19

Please have look at this table:

mysql> desc s_p;

+-------------------------+------------------+------+-----+---------+----------------+    
| Field                   | Type             | Null | Key | Default | Extra          |
+-------------------------+------------------+------+-----+---------+----------------+
| id                      | int(10) unsigned | NO   | PRI | NULL    | auto_increment |
| s_pid                   | int(10) unsigned | YES  | MUL | NULL    |                |
| sm_id                   | int(10) unsigned | YES  | MUL | NULL    |                |
| m_id                    | int(10) unsigned | YES  |     | NULL    |                |
| created                 | datetime         | YES  |     | NULL    |                |
| s_date                  | datetime         | YES  |     | NULL    |                |
| estimated_date          | datetime         | YES  | MUL | NULL    |                |
+-------------------------+------------------+------+-----+---------+----------------+

Now Have a look at these queries:

mysql> select count(*) from s_p where estimated_date is null;
+----------+
| count(*) |
+----------+
|   190580 |
+----------+
1 row in set (0.05 sec)

mysql> select count(*) from s_p where estimated_date is not null;
+----------+
| count(*) |
+----------+
|    35640 |
+----------+
1 row in set (0.07 sec)

mysql> select count(*) from s_p;
+----------+
| count(*) |
+----------+
|  1524785 |
+----------+

The counts above are not matching. While as per my understanding:

Count with IS NULL and Count with IS NOT NULL should be equal to count when queried without where clause.

Any idea on whats happening here?

===================================================

Update on 17th Feb 2012

Since, I found that a lot of people are asking about the kind of values estimated_date currently has. Here is the answer:

mysql> select distinct date(estimated_date) from s_p;

+----------------------+
| date(estimated_date) |
+----------------------+
| NULL                 |
| 2012-02-17           |
| 2012-02-20           |
| 2012-02-21           |
| 2012-02-22           |
| 2012-02-23           |
| 2012-02-24           |
| 2012-02-27           |
| 2012-02-28           |
+----------------------+
9 rows in set (0.42 sec)

As you can see above estimated_date either has NULL or a valid datetime values. There are no zeros or empty strings "".

Can this(original issue) happen if the index on estimated_date has some problem/s?

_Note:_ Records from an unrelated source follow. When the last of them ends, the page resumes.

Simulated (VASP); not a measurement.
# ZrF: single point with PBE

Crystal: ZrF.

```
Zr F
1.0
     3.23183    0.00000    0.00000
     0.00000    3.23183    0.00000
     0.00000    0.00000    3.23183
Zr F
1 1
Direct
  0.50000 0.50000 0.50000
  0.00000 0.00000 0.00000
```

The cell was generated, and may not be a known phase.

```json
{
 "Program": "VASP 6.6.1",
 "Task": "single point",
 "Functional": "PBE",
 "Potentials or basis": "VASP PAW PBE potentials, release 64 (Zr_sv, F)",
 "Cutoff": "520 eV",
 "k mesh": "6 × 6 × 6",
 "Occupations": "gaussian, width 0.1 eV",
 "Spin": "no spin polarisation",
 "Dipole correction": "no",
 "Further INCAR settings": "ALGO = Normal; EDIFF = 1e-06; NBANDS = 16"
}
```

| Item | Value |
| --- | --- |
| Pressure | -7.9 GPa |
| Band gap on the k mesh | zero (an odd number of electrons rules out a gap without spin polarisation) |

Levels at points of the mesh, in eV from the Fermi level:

===================================================

Update on 18th Feb 2012

Here is the show create table output:

 | s_p | CREATE TABLE `s_p` (
  `id` int(10) unsigned NOT NULL AUTO_INCREMENT,
  `s_id` int(10) unsigned DEFAULT NULL,
  `sm_id` int(10) unsigned DEFAULT NULL,
  `m_id` int(10) unsigned DEFAULT NULL,
  `created` datetime DEFAULT NULL,
  `estimated_date` datetime DEFAULT NULL,
   PRIMARY KEY (`id`),
   KEY `sm_id` (`sm_id`),
   KEY `estimated_date_index` (`estimated_date`) USING BTREE,
  ) ENGINE=InnoDB AUTO_INCREMENT=1602491 DEFAULT CHARSET=utf8 |

Again, I can only suspect index on estimated_date here.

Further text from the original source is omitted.